Thursday, 26 September 2019
DANCE REVIEW: Wasteland - Northern Stage - Newcastle-Upon-Tyne
Wasteland is the sequel to Clarke’s most recent production Coal. Coal portrayed the struggle of mining communities during one of the UK’s most infamous political battles in recent history, the miners’ strike of 1984/5. Both pieces come from a personal place as Clarke grew up in the mining village of Grimethorpe and personally witnessed the downfall of the Grimethorpe Colliery in 1994. He saw first-hand the reality of life as a pitman and how that crumbled following the upheaval. It was in fact Gary’s older brother David who inspired the creation of the sequel. During one of the post-show discussions whilst on tour with Coal, a man asked Gary “What about us Gary? What about the next generation?” It was David. He had been a raver in his teenage years and thus the premise was born. Wasteland continues to follow lead dancer Alistair Goldsmith’s character from Coal and explores how his generation gave exhaustedly into submission whilst that of his son rebelled.
Wasteland is in every way the perfect balance. It seamlessly blends rave movement with contemporary dance in such a way that it does not simply feel like one is paying to see what you could see in any nightclub but simultaneously remains true to the original movement language. The dancers' training and expertise is apparent, yet it is also apparent that their characters are normal people who are raving rather than dancers who are raving. This is best displayed in the fight scene which merges all the control and grace of the dancers' movements with the fury of their characters. They remain perfectly synchronised; their movements are immaculately precise and thrum with intense energy. It is a true feat of endurance. This is, in part, how they so successfully create the illusion that it is 5000 people dancing in a derelict warehouse when in reality there are only 5 people on stage. Credit must also be given to the creative team (Lighting & video design: Charles Webber and Set & Costume design: Ryan Dawson Laight), who so effectively cut the stage to make this atmosphere possible.
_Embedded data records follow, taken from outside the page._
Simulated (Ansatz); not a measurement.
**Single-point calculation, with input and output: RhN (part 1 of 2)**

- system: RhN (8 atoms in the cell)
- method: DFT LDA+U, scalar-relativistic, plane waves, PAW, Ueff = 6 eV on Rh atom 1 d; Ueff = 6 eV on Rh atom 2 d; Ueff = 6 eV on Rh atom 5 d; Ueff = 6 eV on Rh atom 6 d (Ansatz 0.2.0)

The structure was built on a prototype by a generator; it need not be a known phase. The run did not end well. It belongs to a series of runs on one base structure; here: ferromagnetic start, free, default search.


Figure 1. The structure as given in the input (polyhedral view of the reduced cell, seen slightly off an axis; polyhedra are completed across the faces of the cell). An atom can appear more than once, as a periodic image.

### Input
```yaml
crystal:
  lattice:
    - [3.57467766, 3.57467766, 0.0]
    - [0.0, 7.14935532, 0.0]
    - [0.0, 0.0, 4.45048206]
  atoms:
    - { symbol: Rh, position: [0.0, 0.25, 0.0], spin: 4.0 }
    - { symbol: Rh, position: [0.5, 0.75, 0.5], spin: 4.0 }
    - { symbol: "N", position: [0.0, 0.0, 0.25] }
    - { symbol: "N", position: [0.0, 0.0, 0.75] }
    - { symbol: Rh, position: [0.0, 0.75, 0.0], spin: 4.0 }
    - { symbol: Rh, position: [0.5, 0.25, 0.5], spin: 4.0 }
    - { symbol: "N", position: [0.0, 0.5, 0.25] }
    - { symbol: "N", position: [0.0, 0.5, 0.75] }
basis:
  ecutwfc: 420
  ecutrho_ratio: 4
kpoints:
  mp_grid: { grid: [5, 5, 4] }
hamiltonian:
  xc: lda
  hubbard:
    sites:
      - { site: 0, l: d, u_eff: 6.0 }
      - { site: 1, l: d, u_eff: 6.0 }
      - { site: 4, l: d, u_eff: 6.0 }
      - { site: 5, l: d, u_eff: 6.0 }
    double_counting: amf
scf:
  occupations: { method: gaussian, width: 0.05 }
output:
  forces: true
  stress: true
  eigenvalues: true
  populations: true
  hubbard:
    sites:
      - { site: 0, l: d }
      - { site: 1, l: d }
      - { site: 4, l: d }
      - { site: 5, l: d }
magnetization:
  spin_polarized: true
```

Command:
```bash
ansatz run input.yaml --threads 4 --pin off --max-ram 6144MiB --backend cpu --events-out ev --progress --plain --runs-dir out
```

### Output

At the heart of the production, Wasteland is a community show. It is about the destruction of one community and how the youth attempted to combat this by creating their own, but it is made unique to each venue’s community by the involvement of local musicians. It is a full circle in multiple senses: the Thatcher government shut down the mining community and so the rave community was born and it subsequently shut that down also, but now Clarke is returning the Rave movement to the people and places that created it. It allows each audience to in some way feel that the show is theirs, whether they have connections to the former mining community or not; a slice of home on stage.
A truly exhilarating viewing, Wasteland tells a raw human narrative through an intense but still somehow real form of movement. Clarke revealed that the third instalment of the trilogy will be completed in a few years and will explore Section 28 and the government's handling of the gay community in the 1980s. Expect big things, if it is anything like Wasteland then it is sure to be a must-see show.